Any help is greatly appreciated!

 

[galactus]

#2. An alternative method could be trig sub.

$\displaystyle \int\frac{x}{(1-x^{2})^{2}}dx$

Let $\displaystyle x=sin(t), \;\ dx=cos(t)dt$

Make the subs and we get:

$\displaystyle \int\frac{sin(t)}{cos^{5}(t)}dt$

Now, let $\displaystyle u=cos(t), \;\ du=-sin(t)dt$

$\displaystyle -\int\frac{1}{u^{5}}du$

 

[chrisr]

They all lend themselves to trigsubs!

1.

\(\displaystyle \int{5x(1-x^2)^{\frac{1}{3}}dx\)

$\displaystyle Right-angled\ triangle,\ perpendicular\ sides\ \sqrt{1-x^2}\ and\ x,$

$\displaystyle hypotenuse=1,\ \theta\ either\ of\ the\ two\ acute\ angles.$

$\displaystyle Sin\theta\ or\ Cos\alpha=x,\ choose\ Sin\theta=x.$

$\displaystyle \frac{dx}{d\theta}=Cos\theta,\ dx=Cos\theta d\theta$

$\displaystyle 1-x^2=1-Sin^{2}\theta=Cos^{2}\theta$

\(\displaystyle 5\int[Cos^{2}\theta]^{\frac{1}{3}}Cos\theta Sin\theta d\theta=5\int{Cos^{\frac{5}{3}}\theta Sin\theta d\theta\)

$\displaystyle Substitute\ Cos\theta=u,\ \frac{du}{d\theta}=-Sin\theta,\ -du=Sin\theta d\theta$

\(\displaystyle -5\int{u^{\frac{5}{3}}du=-5\frac{u^{\frac{8}{3}}}{\frac{8}{3}}+C=-5\frac{Cos^{\frac{8}{3}}\theta}{\frac{8}{3}}+C\)

$\displaystyle =-\frac{15}{8}(\sqrt{1-x^2})^{\frac{8}{3}}+C=-\frac{15}{8}(1-x^2)^{\frac{1}{2}\frac{8}{3}}+C=-\frac{15}{8}(1-x^2)^{\frac{4}{3}}+C$


Using basic substitutions,

\(\displaystyle \int{5x(1-x^2)^{\frac{1}{3}}dx\)

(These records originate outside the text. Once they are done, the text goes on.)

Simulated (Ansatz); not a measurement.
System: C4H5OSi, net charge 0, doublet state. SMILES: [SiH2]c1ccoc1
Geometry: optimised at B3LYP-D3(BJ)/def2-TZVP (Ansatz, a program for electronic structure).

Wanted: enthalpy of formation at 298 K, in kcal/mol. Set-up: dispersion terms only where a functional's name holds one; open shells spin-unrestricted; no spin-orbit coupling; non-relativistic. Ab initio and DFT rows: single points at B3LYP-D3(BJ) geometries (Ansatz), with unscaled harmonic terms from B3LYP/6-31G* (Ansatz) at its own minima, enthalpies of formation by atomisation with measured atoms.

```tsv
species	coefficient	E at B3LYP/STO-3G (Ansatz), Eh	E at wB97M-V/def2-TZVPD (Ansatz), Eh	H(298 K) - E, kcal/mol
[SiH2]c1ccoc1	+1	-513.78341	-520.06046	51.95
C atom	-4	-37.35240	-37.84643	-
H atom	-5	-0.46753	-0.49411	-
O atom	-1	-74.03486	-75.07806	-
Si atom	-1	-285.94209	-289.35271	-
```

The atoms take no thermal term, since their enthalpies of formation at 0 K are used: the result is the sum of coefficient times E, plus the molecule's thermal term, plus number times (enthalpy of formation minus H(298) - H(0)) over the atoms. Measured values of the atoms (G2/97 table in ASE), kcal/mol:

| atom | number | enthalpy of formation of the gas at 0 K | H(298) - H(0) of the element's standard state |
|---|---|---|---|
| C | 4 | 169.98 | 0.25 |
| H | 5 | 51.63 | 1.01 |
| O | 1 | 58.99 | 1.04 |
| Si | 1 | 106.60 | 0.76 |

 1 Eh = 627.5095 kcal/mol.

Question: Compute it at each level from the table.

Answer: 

$\displaystyle u=1-x^2,\ \frac{du}{dx}=-2x,\ -\frac{5}{2}du=5xdx$

\(\displaystyle -\frac{5}{2}\int{u^{\frac{1}{3}}du=-\frac{5}{2}\frac{u^{\frac{4}{3}}}{\frac{4}{3}}+C=-\frac{15}{8}(1-x^2)^{\frac{4}{3}}+C\)


3.

\(\displaystyle \int{(1+\frac{1}{t})^{3}(\frac{1}{t^2})dt\)

$\displaystyle Right-angled\ triangle,\ \theta=acute\ angle,\ \sqrt{1+\frac{1}{t}}=hypotenuse,\ \sqrt{\frac{1}{t}}=adjacent,\ 1=opposite.$

$\displaystyle Sin^2 \theta=\frac{1}{1+\frac{1}{t}},\ \frac{1}{Sin^{2}\theta}=1+\frac{1}{t}=Sec^2 \theta$

$\displaystyle \frac{d}{dt}Sec^2 \theta=-\frac{1}{t^2}$

\(\displaystyle -\int{(Sec^2 \theta)^3 dSec^2 \theta=-\int{u^{3}du=-\frac{u^4}{4}+C=-\frac{Sec^8 \theta}{4}+C\)

$\displaystyle =-\frac{1}{4}(1+\frac{1}{t})^4+C$


Using basic substitutions,

$\displaystyle u=1+\frac{1}{t},\ \frac{du}{dt}=-\frac{1}{t^2}$

\(\displaystyle -\int{u^{3}du=-\frac{u^4}{4}+C=-\frac{1}{4}(1+\frac{1}{t})^4+C\)

 

[soroban]

Hello,l lamaclass!

These are all "simple" substitutions . . .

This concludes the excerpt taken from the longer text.